Trites presents her thesis in chapter 2, "The Metaphor of the
Adolescent Reformer: _Adventures of Huckleberry Finn_ and _Little
Women_." Mark Twain changed "boys' books" first in _The Adventures of
Tom Sawyer_ as he depicts a character who is not "good" but is
acceptable in his "badness."  In contrast, through Huck Finn Twain
creates the anti-hero who is not acceptable in any aspect of his
personality and behavior, but who becomes the impetus of change within
the adult society he inhabits. Twain changes the existing
bildungsromane, the "youth-who-needs-to-grow . . . on the path of
maturation that involves his own evolution into the romantic 'notion'
of the self-aware and Other-oriented individual" (41) into Huck whose
"moral crisis . . . is necessitated by a national crisis of morals"
(42). Trites then identifies the continued definition of the adolescent
reform novel for Twain as being "as much about the need for a nation to
mature as it is about a boy's need to mature" (42). Alcott also alters
the bildungsromane in Jo who is "something of a transcendent character,
a self-reliant nonconformist in the best Emersonian tradition . . .
[she] is a character who serves as a metaphor for her culture's need to
change" (50-51). The characters of both Huck and Jo articulate
differing aspects of needed growth for the nation. For her character
Jo, "Alcott's metaphor [identifies] . . . the need for Americans to
develop gender equality, [while] Huckleberry Finn serves as Twain's
metaphor for the need for Americans to outgrow their racism" (50).

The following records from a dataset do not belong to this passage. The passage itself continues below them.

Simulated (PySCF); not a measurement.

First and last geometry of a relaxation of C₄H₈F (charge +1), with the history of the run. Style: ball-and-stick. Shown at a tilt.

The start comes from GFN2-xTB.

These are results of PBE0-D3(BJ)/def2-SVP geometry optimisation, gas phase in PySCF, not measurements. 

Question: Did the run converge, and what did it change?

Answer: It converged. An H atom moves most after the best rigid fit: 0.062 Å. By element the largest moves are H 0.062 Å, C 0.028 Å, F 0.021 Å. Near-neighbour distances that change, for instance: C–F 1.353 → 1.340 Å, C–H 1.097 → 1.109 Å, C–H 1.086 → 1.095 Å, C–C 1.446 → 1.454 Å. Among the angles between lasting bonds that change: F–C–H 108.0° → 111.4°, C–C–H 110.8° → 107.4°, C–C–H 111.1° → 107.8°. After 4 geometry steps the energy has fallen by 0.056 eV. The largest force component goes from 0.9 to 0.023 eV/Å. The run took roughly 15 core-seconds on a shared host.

Trites also examines the similarities in Twain's and Alcott's views on
philosophy, Christianity, sexuality, psychology. Through epistolary
texts and the published works of each author, Trites traces the
influences of Protestantism and transcendentalism. While each author
had a dislike for one of these two philosophies (Twain for
transcendentalism, Alcott for traditional Protestantism) the
combination of the two ideologies propelled both authors to create the
adolescent reformer who sees the need for change, first in the adult
society, and sometimes within themselves. Additionally, Trites
identifies the shared belief of the two authors that public education
"is the most powerful tool for reform available to the American public"
(70). Trites uses _The Prince and the Pauper_ and _An Old Fashioned
Girl_ respectively to delineate their authors' mutual concerns for
education and its reform.

One additional 'similar difference,' if I may use this oxymoron, is
Twain's and Alcott's individual views on gender and sexuality.
Traditionally, the female's literary genre was designated as the
"domestic" novel, while the male literary genre was the "action" novel.
Trites explains that "both authors have been identified with the
gendered patterns of boys' stories being about adventure and girls'
stories being about family" (112), but she adds that these prescriptive
genderized texts further cause "their ambivalence about writing for
youth" (112).  Despite their shared ambivalence, Trites reiterates,
"Twain and Alcott were instrumental in defining adolescent literature
in the United States as something that assumes youth are interested in
and capable of enacting social change" (113).

In the final chapter "Adolescent Reform Novels: The Legacy of Twain and
Alcott," Trites concludes by addressing the continued and ongoing
influence that each author and their novels have had on modern American
literature. She discusses numerous familiar texts that have followed
Twain's creation of the "American pattern of bildungsroman as a
picaresque: follow a boy on a trip and you'll follow him as he grows"
(144). His literary descendents include _Catcher in the Rye_ and _The
Outsiders_. Trites also includes Scout from _To Kill a Mockingbird_ in
her role as an innocent narrator as a descendant of Twain's influence.
Alcott has also established a distinct legacy with her character of Jo
creating "both the quintessential sister novel about female community
and the prototypical kunstlerroman or the female writer" (146), whose
descendants include _Rebecca of Sunnybrook Farm_, _Anne of Greene
Gables_, and _Harriet the Spy_.

One consistent and persistent concern of literary scholars has been the
question of audience for Twain's texts. Is the intended audience the
adolescent or the adult?  Likewise, the literary scholars of Louisa May
Alcott (and the author herself) debate this same question--for whom is
Alcott's text intended? As she concludes her book, Trites returns to
this question of audience that has plagued the two authors and their
readers. Trites concludes that much of the American canon includes
texts that "involve adolescents or young adults struggling to
understand their role in society in ways that imply that change is at
least desirable" (161). The texts she subsequently lists contain novels
generally considered for the dual audiences of adolescents and adults.
The key factor and cohesive trait, she concludes, is that the
adolescent protagonist reflects the "author's idealism . . . . and
[while] not all of the literature of adolescence descends from Huck and
Jo, much of it . . . belongs to traditions influenced by the strain of
romantic evangelism that permeates American literature" (161).

Reflecting on the continuing dilemma of adolescent literature's place
in the American literary canon, Trites arrives at the same conclusion,
hopefully, that most literary scholars do--we cannot ignore adolescent
literature without risking the failure to understand the complexity and
interrelatedness of all American literature.